Review by Sean Boelman
Todd Haynes is an exceptional filmmaker, so the release of his first-ever documentary film was obviously highly anticipated. And as one would expect, The Velvet Underground is not an average rock documentary, the filmmaker’s and subjects’ unique sensibilities come together to form a genuinely distinctive movie about the musical process.
The movie tells the story of The Velvet Underground, a band whose experimentation with sound became highly influential in the world of rock-and-roll. However, unlike a majority of rock documentaries, this film isn’t just about the eponymous band — it’s more about the scene that popped up around them and allowed them to become who they are.
This is a documentary more for people who are already familiar with rock-and-roll history, as it covers so much ground that pre-existing knowledge would be useful to have. Haynes connects the dots between The Velvet Underground and some of the most popular musicians of the day quite well, but it requires a moderate understanding of the technicalities of music to follow these developments.
There’s something to be said about the counterculture movement of the 1960s (and to a lesser extent, the 1970s), but this is more of a love letter to music. Haynes is clearly much more interested in the musical aspects of the story than the way in which the music reflected the anxieties of society at the time, but if the viewer aligns with those interests, this is a fascinating watch.
Since the movie is about the overall movement that The Velvet Underground started in the music industry, there isn’t as much insight into the band itself as one would expect. There are portions of the film which are devoted to each band member, but this is by no means a biography. Those looking for deeper insight into the personal lives of the band should look elsewhere.

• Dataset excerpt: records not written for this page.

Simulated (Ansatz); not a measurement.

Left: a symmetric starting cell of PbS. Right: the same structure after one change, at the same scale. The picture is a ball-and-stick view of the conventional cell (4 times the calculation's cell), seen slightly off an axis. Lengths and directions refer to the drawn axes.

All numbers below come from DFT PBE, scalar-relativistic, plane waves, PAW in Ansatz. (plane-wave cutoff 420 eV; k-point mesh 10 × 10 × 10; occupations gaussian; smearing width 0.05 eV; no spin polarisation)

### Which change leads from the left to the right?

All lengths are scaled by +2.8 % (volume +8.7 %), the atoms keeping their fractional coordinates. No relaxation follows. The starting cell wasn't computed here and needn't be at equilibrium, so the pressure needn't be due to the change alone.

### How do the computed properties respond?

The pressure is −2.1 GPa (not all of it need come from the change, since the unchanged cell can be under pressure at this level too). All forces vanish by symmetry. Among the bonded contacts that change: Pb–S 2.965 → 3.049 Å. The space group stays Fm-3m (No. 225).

Unsurprisingly, the soundtrack of the movie is very diverse and eclectic. In addition to the songs of The Velvet Underground, which span a wide range in and of themselves, the film features music from the various groups that they influenced. From some of the most popular tunes of the ‘60s and ‘70s to inventive and obscure songs, there is a lot of great music to hear in the movie.
On a technical level, this is one of the most accomplished music documentaries in recent memory. Although one shouldn’t be surprised that Haynes’s newest film is technically impressive, the fact that it is so confident despite being his documentary debut is astounding. There’s rightfully a lot of experimentation to the visual style, fitting given the experimental nature of the subjects’ music, echoing some of the groundbreaking techniques of the classics in the genre.
The Velvet Underground is an amazing documentary, although that won’t come as much of a shock. Those wanting a traditional movie need not bother, but this is a rewarding viewing experience in more ways than one expects.
The Velvet Underground hits theaters and Apple TV+ on October 15.